Qatar’s Offer to Build 3 Power Plants to Ease Lebanon’s Electricity Crisis Is Blocked

Qatar’s Offer to Build 3 Power Plants to Ease Lebanon’s Electricity Crisis Is Blocked

Lebanon’s caretaker economy minister says the country’s rulers, fuel companies and private electricity providers have blocked an offer by gas-rich Qatar to build three renewable energy power plants to ease the crisis-hit nation’s decades-old electricity crisis

BEIRUT — Lebanon’s political class, fuel companies and private electricity providers blocked an offer by gas-rich Qatar to build three renewable energy power plants to ease the crisis-hit nation’s decades-old electricity crisis, Lebanese caretaker economy minister said Thursday.

Lebanon’s electricity crisis worsened after the country’s historic economic meltdown began in October 2019. Power cuts often last for much of the day, leaving many reliant on expensive private generators that work on diesel and raise pollution levels.

Although many people have installed solar power systems in their homes over the past three years, most use it only to fill in when the generator is off. Cost and space issues in urban areas have also limited solar use.

Qatar offered in 2023 to build three power plants with a capacity of 450 megawatts — or about 25% of the small nation’s needs — and since then, Doha didn’t receive a response from Lebanon, caretaker Economy Minister Amin Salam said.

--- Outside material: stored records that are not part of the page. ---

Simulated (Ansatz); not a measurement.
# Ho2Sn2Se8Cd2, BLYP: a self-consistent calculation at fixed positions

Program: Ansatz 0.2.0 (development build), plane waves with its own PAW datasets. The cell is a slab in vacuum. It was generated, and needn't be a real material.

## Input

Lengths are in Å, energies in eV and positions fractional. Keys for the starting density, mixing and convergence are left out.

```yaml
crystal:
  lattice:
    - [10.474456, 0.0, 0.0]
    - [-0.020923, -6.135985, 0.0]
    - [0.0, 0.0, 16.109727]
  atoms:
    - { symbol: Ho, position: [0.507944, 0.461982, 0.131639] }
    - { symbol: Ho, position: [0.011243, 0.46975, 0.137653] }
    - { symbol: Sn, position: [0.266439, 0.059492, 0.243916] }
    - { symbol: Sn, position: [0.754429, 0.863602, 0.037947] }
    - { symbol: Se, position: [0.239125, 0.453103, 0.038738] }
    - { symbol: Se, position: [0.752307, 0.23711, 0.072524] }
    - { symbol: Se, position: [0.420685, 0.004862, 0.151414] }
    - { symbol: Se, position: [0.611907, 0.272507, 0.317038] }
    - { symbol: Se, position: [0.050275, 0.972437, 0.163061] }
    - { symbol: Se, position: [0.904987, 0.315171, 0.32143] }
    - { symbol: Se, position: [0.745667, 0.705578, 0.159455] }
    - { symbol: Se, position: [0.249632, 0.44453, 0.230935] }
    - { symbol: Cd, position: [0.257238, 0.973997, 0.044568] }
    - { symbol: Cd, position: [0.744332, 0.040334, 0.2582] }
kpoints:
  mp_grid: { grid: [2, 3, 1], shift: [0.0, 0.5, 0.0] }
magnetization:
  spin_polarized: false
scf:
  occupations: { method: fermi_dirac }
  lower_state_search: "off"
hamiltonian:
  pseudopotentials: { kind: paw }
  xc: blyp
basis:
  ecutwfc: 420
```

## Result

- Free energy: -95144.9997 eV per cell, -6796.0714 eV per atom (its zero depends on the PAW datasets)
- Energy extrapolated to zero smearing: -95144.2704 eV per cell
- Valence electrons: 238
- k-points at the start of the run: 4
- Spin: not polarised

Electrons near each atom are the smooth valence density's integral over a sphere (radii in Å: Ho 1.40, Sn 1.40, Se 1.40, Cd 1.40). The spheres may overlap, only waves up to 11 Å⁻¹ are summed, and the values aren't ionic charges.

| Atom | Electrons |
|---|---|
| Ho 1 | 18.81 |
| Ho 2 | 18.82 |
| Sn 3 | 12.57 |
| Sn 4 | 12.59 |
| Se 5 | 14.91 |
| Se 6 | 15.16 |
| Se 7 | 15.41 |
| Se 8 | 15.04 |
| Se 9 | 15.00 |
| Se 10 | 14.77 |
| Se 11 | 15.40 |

Lebanon’s energy minister, Walid Fayyad, responded in a news conference held shortly afterward that Qatar only offered to build one power plant with a capacity of 100 megawatts that would be a joint venture between the private and public sectors and not a gift as “some claim.”

Salam said that after Qatar got no response from Lebanon regarding their offer, Doha offered to start with a 100-megawatt plant.

Lebanon’s political class that has been running the country since the end of 1975-90 civil war is largely blamed for the widespread corruption and mismanagement that led to the country’s worst economic crisis in its modern history. Five years after the crisis began, Lebanon’s government hasn’t implemented a staff-level agreement reached with the International Monetary Fund in 2022 and has resisted any reforms in electricity, among other sectors.

People currently get an average of four hours of electricity a day from the state company, which has cost state coffers more than $40 billion over the past three decades because of its chronic budget shortfalls.

“There is a country in darkness that we want to turn its lights on,” Salam told reporters in Beirut, saying that during his last trip to Qatar in April, officials in the gas-rich nation asked him about the offer they put forward in January 2023.

“The Qatari leadership is offering to help Lebanon, so we have to respond to that offer and give results,” Salam said. Had the political leadership been serious in easing the electricity crisis, he said, they would have called for emergency government and parliamentary sessions to approve it.

He blamed “cartels and Mafia” that include fuel companies and 7,200 private generators that are making huge profits because of the electricity crisis.

“We don’t want to breathe poison anymore. We are inhaling poison every day,” Salam said.

“Political bickering is blocking everything in the country,” Salam said referring to lack of reforms as well as unsuccessful attempts to elect a president since the term of President Michel Aoun’s term ended in October 2022.

Lebanon hasn’t built a new power plant in decades. Multiple plans for new ones have run aground on politicians’ factionalism and conflicting patronage interests. The country’s few aging, heavy-fuel oil plants long ago became unable to meet demand.